A paper and a presentation available here:
https://sites.google.com/site/sachinkagarwal/home/publications-talks/gis-2011-infocom-2011
In particular,
https://docs.google.com/viewer?a=v&pid=sites&srcid=ZGVmYXVsdGRvbWFpbnxzYWNoaW5rYWdhcndhbHxneDoyMDVmZTBjYzU3MGQ5MmI2&pli=1
Slides 7,8,9 where the author says that multiple HTTPS connections are being continuously maintained by the Android device.
Abstract:
"Push message delivery, where a client maintains an “always-on” connection with a server in order to be notified of a (asynchronous) message arrival in real-time, is increasingly being used in Internet services. The key message in this paper is that push message delivery on the World Wide Web is not scalable for servers, intermediate network elements, and battery-operated mobile device clients. We present a measurement analysis of a commercially deployed WWW push email service to highlight some of these issues. Next, we suggest content-based optimization to reduce the always-on connection requirement of push messaging. Our idea is based on exploiting the periodic nature of human-to-human messaging. We show how machine learning can accurately model the times of a day or week when messages are least likely to arrive; and turn off always-on connections these times. We apply our approach to a real email data set and our experiments demonstrate that the number of hours of active always-on connections can be cut by half while still achieving real-time message delivery for up to 90% of all messages."
or they could just deploy ipv6 and avoid the need for broke-ass NAT boxes mucking around with the content of user's TCP sessions and packets.
It's funny that you say that, because based on (admittedly half year old) data that an app developer collected about reconnect rates, Japan was by an order of magnitude the worst country with regards to number of reconnects that this app had to perform (DoCoMo was the second-to-worst carrier around the world).
Reconnects happen because the cell carrier closes a connection or times out--a good cell carrier won't change your IP address or RST your connections when you switch towers, but a bad one might decide to assign a new IP address each time. On some apps, reconnection may consume up to 1MB of bandwidth each time as they attempts to resync data (Yes, good apps shouldn't do this, but I have seen it happen.)

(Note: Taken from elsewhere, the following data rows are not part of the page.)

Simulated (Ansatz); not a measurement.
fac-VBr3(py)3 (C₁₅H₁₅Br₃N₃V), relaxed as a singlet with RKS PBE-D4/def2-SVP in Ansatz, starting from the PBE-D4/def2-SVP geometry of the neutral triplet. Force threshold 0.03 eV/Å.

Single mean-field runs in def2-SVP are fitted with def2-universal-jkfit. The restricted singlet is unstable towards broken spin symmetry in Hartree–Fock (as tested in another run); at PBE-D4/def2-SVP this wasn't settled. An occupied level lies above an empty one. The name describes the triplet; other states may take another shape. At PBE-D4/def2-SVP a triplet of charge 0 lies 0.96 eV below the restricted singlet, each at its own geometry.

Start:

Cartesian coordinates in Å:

The problem is not Android -- the problem is the shitty QoS that most mobile carriers put on their networks, combined with the fact that they often kill connections at the NAT layer without notification, time out connections over unwanted ports and block protocols that they don't like.
The end result is that everything on a cell network has to happen over port 80 or port 443, with the SSL negotiation overhead that involves, combined with sending keepalives every 4 minutes. Yes, Android is unoptimized. DoCoMo might be doing everything right, but they bear the price of all of the terrible cell carriers that go out of their way to block data (AT&T, T-Mobile, I'm looking at you). Android 4.0 has a Data usage monitor that helps a ton in debugging misbehaving apps, but data is a fact of life.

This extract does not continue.